1. Introduction
Classroom assessment is a key component for effective teaching and learning, as it provides important information for both teachers and students to identify and analyse the learning difficulties and, thus, for teachers to seek related pedagogical intervention or for students to engage in self-directed efforts to tackle their difficulties [
1]. The role of classroom assessment as a crucial part of teaching and learning is equally, if not more, important in online teaching and learning. Although online learning, owing to technical and contextual factors, entails a range of behaviours, which are different from those in offline learning [
2], classroom assessment is still needed as an indispensable part of teaching and learning to examine students’ behaviours and evaluate their learning outcomes [
3]. Online assessment may even develop from a novel method of evaluation to a norm, as an increasing number of courses have been making online assessment mandatory. [
4] Therefore, more research endeavours are anticipated, to explore how classroom assessment should be effectively conducted for online teaching and learning, which involves different learning behaviours from those in offline teaching and learning. Specifically, what kind of behavioural cues should teachers draw on for online-classroom assessment should be of primary interest to both researchers and practising teachers. Whilst behavioural cues have long been investigated as an important source of effective assessment, relatively little research has examined how they may impact online assessment and how their impact may differ for online assessment from that of offline assessment [
5].
Although a variety of sources can be drawn on to elicit behavioural cues for the purpose of classroom assessment [
6], behavioural cues are mostly obtained via teachers’ direct observation, particularly in an offline classroom [
7]. Consequently, in online teaching, lack of access to such observation, which is not only direct but also multi-dimensional, may require teachers to seek alternative methods of obtaining students’ behavioural cues. A natural and effective approach to obtaining behavioural cues is for students to report their own learning process and outcome as an indirect lens for teachers to observe their behaviours [
8,
9]. Previous research has also shown the usefulness of students’ own reporting, for instance in the form of student feedback, in providing the teacher with important information with which to conduct assessment [
10]. In this study, such an approach is conceptualised as self-reporting, which serves as a source of assessment data in online teaching and learning.
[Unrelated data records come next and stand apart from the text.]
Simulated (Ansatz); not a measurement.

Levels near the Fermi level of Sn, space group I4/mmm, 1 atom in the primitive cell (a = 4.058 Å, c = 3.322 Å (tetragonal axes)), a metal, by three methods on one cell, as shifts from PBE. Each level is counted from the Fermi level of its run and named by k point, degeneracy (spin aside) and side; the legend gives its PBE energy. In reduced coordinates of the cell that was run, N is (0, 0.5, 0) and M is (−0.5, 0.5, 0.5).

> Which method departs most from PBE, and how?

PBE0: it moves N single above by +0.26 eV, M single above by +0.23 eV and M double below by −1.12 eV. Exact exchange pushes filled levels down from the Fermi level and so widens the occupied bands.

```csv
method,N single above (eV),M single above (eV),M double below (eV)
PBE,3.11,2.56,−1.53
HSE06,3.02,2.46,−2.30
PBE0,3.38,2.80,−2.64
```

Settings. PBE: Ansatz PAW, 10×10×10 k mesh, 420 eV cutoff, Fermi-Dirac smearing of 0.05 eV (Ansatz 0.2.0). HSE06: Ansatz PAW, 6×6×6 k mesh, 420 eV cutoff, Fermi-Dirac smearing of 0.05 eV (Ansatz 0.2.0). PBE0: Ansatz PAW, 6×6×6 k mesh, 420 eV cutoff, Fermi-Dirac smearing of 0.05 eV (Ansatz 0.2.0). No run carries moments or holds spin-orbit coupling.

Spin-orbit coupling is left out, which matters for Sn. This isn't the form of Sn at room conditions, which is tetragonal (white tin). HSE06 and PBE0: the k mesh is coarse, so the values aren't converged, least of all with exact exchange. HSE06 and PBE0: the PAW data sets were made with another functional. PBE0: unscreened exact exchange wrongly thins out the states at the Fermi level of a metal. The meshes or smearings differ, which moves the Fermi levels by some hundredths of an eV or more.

Due to factors such as selective attention and mistaken perception, students’ self-reporting may not accurately represent their learning behaviours, making teachers’ follow-up examination on such self-reporting a necessary step to ensure or enhance the accuracy of the assessment data from this source. In other words, teachers need to engage in a certain follow-up interaction as a kind of assessment-data enhancer. Such an enhancer should help teachers validate students’ self-reporting and, when necessary, elicit additional information or evidence that the self-reporting fails to include and present. Hence, the combination of a student’s self-reporting and a teacher’s follow-up interaction can be conceptualised as interactive self-reporting, consisting of the original student’s report, the teacher’s follow-up interaction as an assessment-data enhancer, and the student’s response to the enhancer. It seems most likely that interactive self-reporting can be utilised as an alternative means to elicit behavioural cues in online-classroom assessment.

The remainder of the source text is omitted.